Ava is 10 years old and in the 5th Grade; her older sister, Pip, is in the 7th Grade. Ava and Pip is really Ava’s story. At one point Ava hypothesizes:
The key might be to know, in your heart and your head, what you want to say and how you want to say it, and then to just trust that it will come out right if you write and rewrite and rerewrite.
This is a perfect description of Ava’s own story. Her family loves wordplay–palindromes, anagrams, puns, etc. and Ava’s diary entries use many of those devices to explore what it means to find and use her own voice. Along the way she also shares with us the way in which Pip discovers and begins to use her voice as well.
Anyone with a sibling can identify with Ava as she writes about her conflicting feelings about Pip. She aches for her sister when she sees how sad and lonely she is. She also feels a little jealous of the extra attention her parents seem to give Pip in order to help her break out of her sadness and her crippling shyness with people outside the family. This conflict of feelings rises up in Ava when a new student in Pip’s class throws a party the same day as Pip’s birthday party. Ava is outraged on her sister’s behalf when, one by one, Pip’s friends cancel their plans with her in order to go to the other party. Because Ava is a writer she uses the written word to experiment with her own voice about the situation. She writes a fable about a “Queen Bea” for a school contest that only vaguely conceals the identity of the new student at the center of Pip’s current distress. The moral Ava gives to her story is: “There is no shortcut to true friendship.”
When Ava’s story is published along with some of the other story entries from the contest the student about whom Ava has written (Bea Bates) recognizes herself in Ava’s story and confronts her about it. The events which follow are the reason Ava and Pip is so much more than a clichéd story about friendship and sibling relationships. Through both Bea and Ava’s actions young readers get a realistic–albeit contained– look at both the basic elements of relational bullying AND respectfully assertive behavior appropriate to the situation. Ava has the opportunity to discover the true power of words and language to both hurt AND lift up others. This leads to an awareness of the responsibility that comes with using language in addition to the delights of wordplay and self-expression.

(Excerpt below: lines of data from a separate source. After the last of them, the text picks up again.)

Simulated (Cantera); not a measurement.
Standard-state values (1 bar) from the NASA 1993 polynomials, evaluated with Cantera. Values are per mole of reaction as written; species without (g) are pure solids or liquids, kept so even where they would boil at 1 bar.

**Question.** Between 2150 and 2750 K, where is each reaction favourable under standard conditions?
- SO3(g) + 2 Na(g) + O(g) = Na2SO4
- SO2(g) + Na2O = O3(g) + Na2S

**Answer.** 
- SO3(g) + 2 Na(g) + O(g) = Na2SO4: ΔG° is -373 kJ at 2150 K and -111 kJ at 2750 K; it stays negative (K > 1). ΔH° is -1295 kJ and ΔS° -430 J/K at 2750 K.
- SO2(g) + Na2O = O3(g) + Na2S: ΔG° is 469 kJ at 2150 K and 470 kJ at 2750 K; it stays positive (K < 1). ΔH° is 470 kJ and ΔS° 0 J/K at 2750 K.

Ava and Pip is a terrific choice among the Lovelace nominees this year as a read-aloud at home or in the classroom, as well a fairly quick and easy independent read. The language, story and sentence structure are all uncomplicated and easily processed by the young readers while the multi-layered plot and opportunities for complex wordplay interwoven throughout the story offer appropriate challenges for older elementary school readers. Classroom teachers will find ample opportunities within the story for springboards to language/wordplay activities and concepts as well as the starting point for discussions about classroom norms and interpersonal behavior. This one is a winner for a multitude of reasons!